Differentiable Decision Makers

Learning Structured Decision Procedures with Gradients and Networks
Andrew Sonin

In many modern optimization pipelines — from classical machine learning models to cutting-edge AI systems — the process of tuning parameters and hyperparameters remains stubbornly discrete, heuristic, and slow. What if, instead of treating entire algorithms as black boxes, we could differentiate through them just like we do through neural networks? What if the logic behind decision-making could itself become part of a smooth, trainable computational graph? This article introduces the concept of differentiable algorithms — a class of computational procedures where every operation, even those involving optimization problems, supports gradient propagation. The implications are profound: from faster training to deeper algorithm integration, this paradigm opens a new frontier in algorithm design and learning.
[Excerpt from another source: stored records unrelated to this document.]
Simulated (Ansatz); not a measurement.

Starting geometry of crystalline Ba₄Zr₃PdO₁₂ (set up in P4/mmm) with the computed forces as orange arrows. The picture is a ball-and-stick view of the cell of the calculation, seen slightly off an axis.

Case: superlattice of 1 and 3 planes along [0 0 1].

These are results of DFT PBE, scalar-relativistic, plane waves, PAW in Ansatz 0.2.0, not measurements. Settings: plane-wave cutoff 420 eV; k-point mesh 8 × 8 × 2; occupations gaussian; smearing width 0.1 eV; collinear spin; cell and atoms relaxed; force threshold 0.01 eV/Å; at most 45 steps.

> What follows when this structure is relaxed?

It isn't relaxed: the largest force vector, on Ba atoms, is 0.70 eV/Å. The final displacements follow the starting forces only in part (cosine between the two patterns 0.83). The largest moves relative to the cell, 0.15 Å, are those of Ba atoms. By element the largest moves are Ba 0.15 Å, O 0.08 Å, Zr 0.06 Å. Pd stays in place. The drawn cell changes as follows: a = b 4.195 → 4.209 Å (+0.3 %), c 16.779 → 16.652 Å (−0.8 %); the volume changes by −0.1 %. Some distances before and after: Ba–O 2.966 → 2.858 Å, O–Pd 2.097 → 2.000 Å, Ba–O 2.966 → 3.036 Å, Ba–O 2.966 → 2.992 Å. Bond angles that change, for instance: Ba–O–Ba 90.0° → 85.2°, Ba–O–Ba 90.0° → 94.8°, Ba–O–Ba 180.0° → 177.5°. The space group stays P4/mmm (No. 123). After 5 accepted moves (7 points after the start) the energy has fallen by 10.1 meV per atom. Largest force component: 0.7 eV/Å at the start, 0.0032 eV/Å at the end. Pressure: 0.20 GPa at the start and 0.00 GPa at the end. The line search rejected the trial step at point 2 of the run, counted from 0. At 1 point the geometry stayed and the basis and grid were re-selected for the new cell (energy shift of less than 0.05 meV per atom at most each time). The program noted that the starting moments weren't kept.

🔥 Why Differentiable Algorithms Might Be the Future of Optimization

In the course of my recent research, I stumbled upon an intriguing pattern:

  1. If an algorithm contains a logical decision-making block, it can often — under reasonable assumptions — be reformulated as the optimizer’s argument for a smooth function.

  2. A surprisingly wide class of algorithms, much larger than you’d initially expect, can be expressed as compositions of the following building blocks:

    • Smooth functions of input data and hyperparameters,

    • Optimization arguments (e.g., argmin or argmax) of smooth functions over the same.

If every component in this composition is smooth, then the entire construction is also smooth. We’ll refer to this function as \(w\), and such an algorithm as a differentiable algorithm. If the representation is exact rather than approximate, we call it a strictly differentiable algorithm.

Let’s dig into why this perspective is so powerful.

🎯 Why Should You Care?

The main appeal of differentiable algorithms is this:

They allow you to optimize hyperparameters using gradient descent instead of costly grid or random search — often with dramatically lower time and memory complexity.

Here’s a conceptual diagram illustrating how such an algorithm flows:

Differentiable Algorithm Graph In this diagram:

This terminology is based on the Deep Declarative Networks framework we’ve discussed before.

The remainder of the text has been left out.